I am trying to find the fastest way to perform the following pairwise distance calculation in Python. I want to use the distances to rank a list_of_objects
by their similarity.
Each item in the list_of_objects
is characterised by four measurements a, b, c, d, which are made on very different scales e.g.:
object_1 = [0.2, 4.5, 198, 0.003]
object_2 = [0.3, 2.0, 999, 0.001]
object_3 = [0.1, 9.2, 321, 0.023]
list_of_objects = [object_1, object_2, object_3]
The aim is to get a pairwise distance matrix of the objects in list_of_objects
. However, I want to be able to specify the 'relative importance' of each measurement in my distance calculation via a weights vector with one weight per measurement, e.g.:
weights = [1, 1, 1, 1]
would indicate that all measurements are equally weighted. In this case I want each measurement to contribute equally to the distance between objects, regardless of the measurement scale. Alternatively:
weights = [1, 1, 1, 10]
would indicate that I want measurement d to contribute 10x more than the other measurements to the distance between objects.

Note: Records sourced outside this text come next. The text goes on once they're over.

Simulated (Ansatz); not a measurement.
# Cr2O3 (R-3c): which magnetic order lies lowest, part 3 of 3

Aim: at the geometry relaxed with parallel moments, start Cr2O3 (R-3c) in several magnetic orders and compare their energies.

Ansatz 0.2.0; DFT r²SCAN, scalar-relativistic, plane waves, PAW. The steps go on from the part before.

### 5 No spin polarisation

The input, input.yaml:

My current algorithm looks like this:
- Calculate a pairwise distance matrix for each measurement
- Normalise each distance matrix so that the maximum is 1
- Multiply each distance matrix by the appropriate weight from
weights
- Sum the distance matrices to generate a single pairwise matrix
- Use the matrix from 4 to provide a ranked list of pairs of objects from
list_of_objects
This works fine, and gives me a weighted version of the city-block distance between objects.
I have two questions:
Without changing the algorithm, what's the fastest implementation in SciPy, NumPy or SciKit-Learn to perform the initial distance matrix calculations.
Is there an existing multi-dimensional distance approach that does all of this for me?
For Q 2, I have looked, but couldn't find anything with a built-in step that does the 'relative importance' in the way that I want.
Other suggestions welcome. Happy to clarify if I've missed details.